7/22/2008

The Bishop and Social Justice

The Chicago Consultation is hard at work at Lambeth, providing information and opinion for the bishops at Lambeth not readily available through official channels and news releases. I was asked to provide one of the reflections on the "Theme of the Day." It was published HERE. On that page there are several resources. The daily Lambeth Witness is listed part way down the page. Click on issue #3 for the copy with my essay. Better yet, if you haven't read it all, start with #1 and work forward.

The text is as follows.


A REFLECTION ON THE THEME OF THE DAY
Transforming Society: the bishop and social justice

The Fourth Element
by Mark Harris
Diocese of Delaware (USA)

The fourth element in the Lambeth Quadrilateral has been the most problematic and most challenging. It reads: “The Historic Episcopate, locally adapted in the methods of its administration to the varying needs of the nations and peoples called of God into the unity of His Church.”

Every bishop has to confront the realities of the needs of the nations and peoples they serve and recognize that from place to place those needs vary. Yet all the people of God, lay and ordained, come equipped for these tasks with the Word of God, the Faith of the Church and the Sacramental life.

Bishops practice their ministry, their administration, with that great treasure already in place. That treasure lies both within the dioceses (as a jurisdictional territory) and without the diocese. The bishop draws support and challenge both from the faithful community of the dioceses, the collegial ministry with other bishops and their communities, and from the fellowship that is the Anglican Communion. Bishops are blessed to be part of communities as well as leaders of them.

The needs of the “nations and peoples” constitute the environment for the social justice agenda of the church. Every bishop is most immediately affected by the agendas that are local to their ministry – their jurisdiction. At the same time there are regional, national and global concerns with which every bishop must also grapple.

So it is, for example, that locally there might be concerns for people who work in agriculture, but that in turn might relate to fair wage practices in the country and to the unjust local conditions brought on by global agribusiness.

To be a bishop in the Anglican Communion in this present time is to look directly and honestly at the brokenness and hurting of this world and to see there the possibilities for blessing, for the breaking in of a justice worthy of God’s good pleasure and for a society that honors the dignity of every human being.

In that context social justice concerns not only the injustices that come from economic and social inequalities but also the blessings that are possible when those are addressed. Justice is a progressive matter – that is, justice demands that we call the unjust to account, but it also requires that we call God’s blessing on those who have suffered injustice in this broken and hurting world by finding a way for justice to be theirs as well.

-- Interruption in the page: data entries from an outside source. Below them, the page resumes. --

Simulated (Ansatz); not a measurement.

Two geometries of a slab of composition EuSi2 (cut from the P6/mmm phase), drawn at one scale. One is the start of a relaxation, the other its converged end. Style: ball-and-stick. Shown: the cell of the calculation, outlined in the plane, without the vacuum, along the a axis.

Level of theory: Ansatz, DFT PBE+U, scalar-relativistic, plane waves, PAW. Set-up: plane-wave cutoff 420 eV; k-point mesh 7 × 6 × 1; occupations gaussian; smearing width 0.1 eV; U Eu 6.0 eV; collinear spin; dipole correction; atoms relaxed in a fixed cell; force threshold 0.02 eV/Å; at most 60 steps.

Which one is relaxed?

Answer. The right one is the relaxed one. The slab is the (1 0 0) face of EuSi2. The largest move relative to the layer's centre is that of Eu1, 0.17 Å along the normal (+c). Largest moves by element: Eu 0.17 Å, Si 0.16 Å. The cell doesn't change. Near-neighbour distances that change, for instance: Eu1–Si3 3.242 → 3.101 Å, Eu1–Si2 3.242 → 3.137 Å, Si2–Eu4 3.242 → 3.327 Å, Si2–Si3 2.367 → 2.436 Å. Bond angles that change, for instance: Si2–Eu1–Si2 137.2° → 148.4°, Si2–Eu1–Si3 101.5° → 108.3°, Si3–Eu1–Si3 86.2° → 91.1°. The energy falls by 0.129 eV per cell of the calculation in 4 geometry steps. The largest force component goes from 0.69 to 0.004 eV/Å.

The question “What is my role as a bishop and our roles as bishops in Communion in a blessed but broken and hurting world” is helpful but limits the question to role. Every bishop, however, is called to do more than fill a role. As is true for every Christian we must adapt to local conditions the call to be incarnational of both the prophetic and pastoral presence of Christ Jesus.

Thus the question becomes, “What must I do and what must we do to establish the blessings of justice in the broken and hurting world, not in the role we play but in Christ, in whom we have our being.”